We are all strangers in a strange land, longing for home, but not quite knowing what or where home is. We glimpse it sometimes in our dreams, or as we turn a corner, and suddenly there is a strange, sweet familiarity that vanishes almost as soon as it comes . . .
Madeline L’Engle, The Rock That is Higher
Sometimes, I bring the remnant of a dream with me when I wake, reluctant to let go of a place or a person or a feeling. Maybe you too?
Sehnsucht.
C.S. Lewis defined the German word as an “inconsolable longing in the human heart for which we know not what“. Part melancholy, part joy, sehnsucht touches our heart in the deep and secret places. “Such longing is in itself the very reverse of wishful thinking: it is more like thoughtful wishing,” says Lewis. Thoughtful wishing. Yes, that’s it.
When it comes with a dream, in those first waking moments, I simply rest in the bitter sweetness of it. I try to hold on to it realizing, even as I do, that it is already fading from my finite mind.

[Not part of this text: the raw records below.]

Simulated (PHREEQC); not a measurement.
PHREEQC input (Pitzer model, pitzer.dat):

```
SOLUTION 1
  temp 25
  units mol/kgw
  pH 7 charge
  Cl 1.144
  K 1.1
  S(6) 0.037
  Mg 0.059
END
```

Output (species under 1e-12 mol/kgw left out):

Perhaps, later in the day, I remember whatever it was in the dream that brought it on in the first place: people, gone from this earth but still alive in my heart; places I haven’t been to for a lifetime—maybe never—but that I can almost weep from wishing to return to; a period of time, gone but still alive in my memory.
Sometimes sehnsucht is evoked through my senses from the feel of the wind on my arms when I stand on the prairie on a warm summer afternoon, or the smell of Jergens hand lotion, or the tune of a lullaby, or taste of a fresh tomato on white bread sandwich.
Sometimes it comes from nowhere.
The first is itself the memory of a memory. As I stood beside a flowering currant bush on a summer day there suddenly arose in me without warning, and as if from a depth not of years but of centuries, the memory of that earlier morning at the Old House when my brother had brought his toy garden into the nursery. It is difficult to find words strong enough for the sensation which came over me . . . It was a sensation, of course, of desire, but desire for what? Not, certainly, for a biscuit tin filled with moss, nor even (though that came into it) for my own past… And before I knew what I desired, the desire itself was gone, the whole glimpse withdrawn, the world turned commonplace again, or only stirred by a longing for the longing that had just ceased. It had taken only a moment of time; and in a certain sense everything else that had ever happened to me was insignificant in comparison.
C.S. Lewis, Surprised by Joy
Sometimes it takes me to a melancholy place of regret, grief, or lost opportunity. It reminds me of plans not yet fulfilled, prayers not yet answered, and goals not yet achieved.
Other times it refocuses my intention like a sweet and unexpected gift that points me in the direction of a new and unexpected path.
Sometimes it just simply is.
It makes me quiet and reminds me to listen. I whisper a prayer of gratitude and embrace it as a gift from the Divine: a promise and a foretaste of eternity.
If we find ourselves with a desire that nothing in this world can satisfy, the most probable explanation is that we were made for another world.
C.S. Lewis

I’m a thrilled when I see we relish similar authors and quotes.. It’s like meeting old friends here. Thank you, Linda.